Monday, September 8, 2008

bvm-med.jpgIf a tree falls in the forest and nobody hears, did it really fall? We all know the answer to that one.
Let's take that concept, (okay, maybe stretch it just a wee bit for illustrative purposes) and look at Medjugorie. If an apparition happens, a devotion develops surrounding that apparition, and people are converted and nourished through that devotion but the priest who advised the visionaries gets sanctioned by the Congregation for the Doctrine of the Faith more than 20 years later, did the apparitions happen? Is the devotion legitimate and acceptable? That's the question that needs to be asked today.
In Friday's Zoomcast I ran a story about Fr. Tomislav Vlasic, the Franciscan Minor friar who was instrumental in getting the word out about the apparitions at Medjugorie and served as spiritual director to the teenagers receiving the visions. It seems after the visions at Medjugorie became public knowledge, it also became public knowledge that the priest had comported himself in a very unpriestly manner. He moved to Italy and started a new community, without anyone's approval it seems. This past January the Congregation for the Doctrine of the Faith, Pope Benedict's former department, issued, essentialy, a cease-and-desist order. The degree ordered Fr. Vlasic to cut off contact with his lay community, stop appearing in public, stop hearing confessions, and go back to a Fransiscan monastery in Italy. Fr. Vlasic didn't do any of that.

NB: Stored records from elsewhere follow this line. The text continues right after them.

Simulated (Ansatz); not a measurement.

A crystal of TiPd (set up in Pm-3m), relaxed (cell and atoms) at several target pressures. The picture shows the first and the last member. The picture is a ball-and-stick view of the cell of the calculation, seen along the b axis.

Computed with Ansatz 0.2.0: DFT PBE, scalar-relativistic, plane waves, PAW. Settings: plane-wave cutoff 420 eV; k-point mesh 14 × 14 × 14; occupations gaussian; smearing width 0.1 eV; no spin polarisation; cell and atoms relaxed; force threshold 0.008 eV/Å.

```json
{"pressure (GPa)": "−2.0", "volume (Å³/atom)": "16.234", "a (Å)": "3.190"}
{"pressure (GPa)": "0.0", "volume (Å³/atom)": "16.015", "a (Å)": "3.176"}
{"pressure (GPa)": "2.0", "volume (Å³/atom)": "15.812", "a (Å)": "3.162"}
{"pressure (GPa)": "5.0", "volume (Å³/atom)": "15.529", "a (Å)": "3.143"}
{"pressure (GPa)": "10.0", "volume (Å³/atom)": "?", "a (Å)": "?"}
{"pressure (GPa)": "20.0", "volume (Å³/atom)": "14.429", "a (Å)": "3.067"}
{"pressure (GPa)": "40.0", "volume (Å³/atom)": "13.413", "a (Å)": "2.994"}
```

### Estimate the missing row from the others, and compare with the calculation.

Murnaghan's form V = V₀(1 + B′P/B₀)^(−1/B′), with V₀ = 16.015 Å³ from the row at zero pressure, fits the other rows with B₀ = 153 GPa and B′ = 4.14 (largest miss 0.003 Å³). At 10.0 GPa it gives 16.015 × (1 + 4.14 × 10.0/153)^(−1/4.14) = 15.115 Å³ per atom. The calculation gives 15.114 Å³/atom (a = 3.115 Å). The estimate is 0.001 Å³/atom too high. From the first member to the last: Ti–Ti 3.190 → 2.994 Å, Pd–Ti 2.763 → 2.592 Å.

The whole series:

Various articles I read Friday morning say Fr. Vlasic instead threw himself into his work with zeal, making public appearances, inaugurating buildings, and all sorts of other things the went against the cease and desist order. The Congregation had no choice but to ask the Bishop of Vlasic's diocese, Mostar-Dunov, the diocese in which Medjugorie is located, to inform the faithful about Fr. Vlasic's current state.
Sad, but unfortunatley these things happen.
However, in this case Fr. Vlasic is not just any old parish priest. He is the priest who helped spread the word about the apparitions at Medjugorie. This decree from the Congration is meant to reprimand Fr. Vlasic for his personal behaviours that have go against his duties of obedience to his Fransiscan superiors, his obligations as a priest. However, if the headlines in England's Daily Mail and others are any indication, many people are quick to assume that the disciplining of Fr. Vlasic is a commentary on the validity of the Medjugorian apparitions and the devotion to the Madonna of Medjugoria.
From a journalistic point of view, this is disheartening. The decree from the Congregation for the Doctrine of the faith doesn't mention the Medjugorian apparitions, nor does the letter posted by the Bishop of Mostar-Dunov.
It does naturally raise questions in people's minds about Medjugorie. If the Vatican does at some point in future take a stance against the validity of these apparitions, what do we make then of the conversions inspired by people's experiences as pilgrims to Medjugorie? What do we make of the devotion to Our Lady that has been inspired through these apparitions? More importantly, can the faithful, can the public (and journalists!) really take a position on the validity of the alleged Medjugorian apparitions and everything that comes with it, based on the behavior of one man?
If the Vatican won't do it, I'm not ready to do it either.